| Florida Times-Union
There’s a long way to go, but a running club’s $50,000 donation has started a push by nonprofit Groundwork Jacksonville to bankroll designs to connect six miles of trails through the city’s core.
“It’s huge,” Groundwork CEO Kay Ehas said of the gift from JTC Running that was the first step in a roughly $430,000 fundraising effort to help pay for the designs.
The new visuals will detail work being planned to remake a 1.3-mile stretch of the old S Line rail route crossing Springfield and surrounding neighborhoods. That section, called the S Line Connector, would connect with trails to its north and south to form an unbroken route from downtown’s Brooklyn area to Norwood Plaza near Gateway Mall on the Northside.
The city has tentatively scheduled $2.8 million in its 2021-22 capital budget to build the connector, but before then the city has an agreement with Groundwork that each will pay half of the estimated $860,000 design bill.
To have the designs ready in time, Groundwork is trying to raise its share of the project cost by December. Ehas said she the group is asking wealthy donors and grant-giving foundations but having a substantial part of the money already on hand is helping to get the project started.
In addition to two existing stretches of the S Line, construction is scheduled to start this year on a model leg of Groundwork’s Emerald Trail, a web of greenways intended to eventually stretch for 30 miles and include the S Line.
The model section will run from the S Line’s southern endpoint near Myrtle Avenue in LaVilla to Park Street in Brooklyn near McCoys Creek.
Being able to run or bike a trail from McCoys Creek to the Northside could have real appeal, said Larry Roberts, president of JTC Running, the club that organizes the annual Gate River Run and other First Coast races.
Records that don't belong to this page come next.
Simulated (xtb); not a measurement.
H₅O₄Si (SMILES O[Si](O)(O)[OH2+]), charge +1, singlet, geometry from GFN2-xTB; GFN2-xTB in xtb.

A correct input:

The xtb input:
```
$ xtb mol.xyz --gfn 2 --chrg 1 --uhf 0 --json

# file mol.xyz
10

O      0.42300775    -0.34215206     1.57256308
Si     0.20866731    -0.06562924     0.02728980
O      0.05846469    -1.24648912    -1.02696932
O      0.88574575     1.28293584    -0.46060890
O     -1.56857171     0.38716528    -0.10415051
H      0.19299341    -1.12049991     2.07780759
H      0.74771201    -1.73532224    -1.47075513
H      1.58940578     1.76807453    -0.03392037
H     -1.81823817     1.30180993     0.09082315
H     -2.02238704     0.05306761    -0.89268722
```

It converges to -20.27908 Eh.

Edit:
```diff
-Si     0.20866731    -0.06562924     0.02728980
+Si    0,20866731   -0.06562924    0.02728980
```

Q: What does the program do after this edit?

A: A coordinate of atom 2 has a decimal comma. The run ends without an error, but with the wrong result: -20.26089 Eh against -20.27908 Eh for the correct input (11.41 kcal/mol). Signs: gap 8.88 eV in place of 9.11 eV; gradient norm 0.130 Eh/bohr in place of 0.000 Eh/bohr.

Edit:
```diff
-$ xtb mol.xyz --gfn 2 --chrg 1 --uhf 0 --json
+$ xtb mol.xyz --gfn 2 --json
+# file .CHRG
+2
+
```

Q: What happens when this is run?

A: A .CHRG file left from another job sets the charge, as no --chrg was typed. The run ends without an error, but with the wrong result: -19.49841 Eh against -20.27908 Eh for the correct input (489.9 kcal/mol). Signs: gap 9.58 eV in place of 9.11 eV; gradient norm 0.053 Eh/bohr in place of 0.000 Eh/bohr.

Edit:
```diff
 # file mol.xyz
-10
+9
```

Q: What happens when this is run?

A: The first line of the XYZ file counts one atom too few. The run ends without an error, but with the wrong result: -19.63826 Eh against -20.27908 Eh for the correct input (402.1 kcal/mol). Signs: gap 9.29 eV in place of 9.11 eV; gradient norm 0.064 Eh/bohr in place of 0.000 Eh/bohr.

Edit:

He said some JTC members already use the northern leg of the S Line, which passes near Evergreen Cemetery, but it’s not that well known because it’s out of the way for many people.
A Northside route that passes through downtown has more visibility and, Roberts said, could find Southside fans when a multi-use path the Department of Transportation is building alongside the Fuller Warren Bridge is completed next year, making it easier to bike from one side of the river to the other and learn about new parts of town.
“I just think it’s a great idea for inclusiveness,” he said of Groundwork’s project.
Early steps to design the S Line Connector could start next month for part of the plans needed around the Phoenix Arts District along Liberty Street.
The 4.5-acre complex of warehouses is targeted for conversion into artist studios and workshops, galleries and apartments. Ehas said having some design in hand could help both her group and people interested in the new district taking shape there.
Initial renderings of the S Line Connector emphasize walkways, landscaping and lighting, but the final designs have to be specific and detailed enough for contractors to actually build.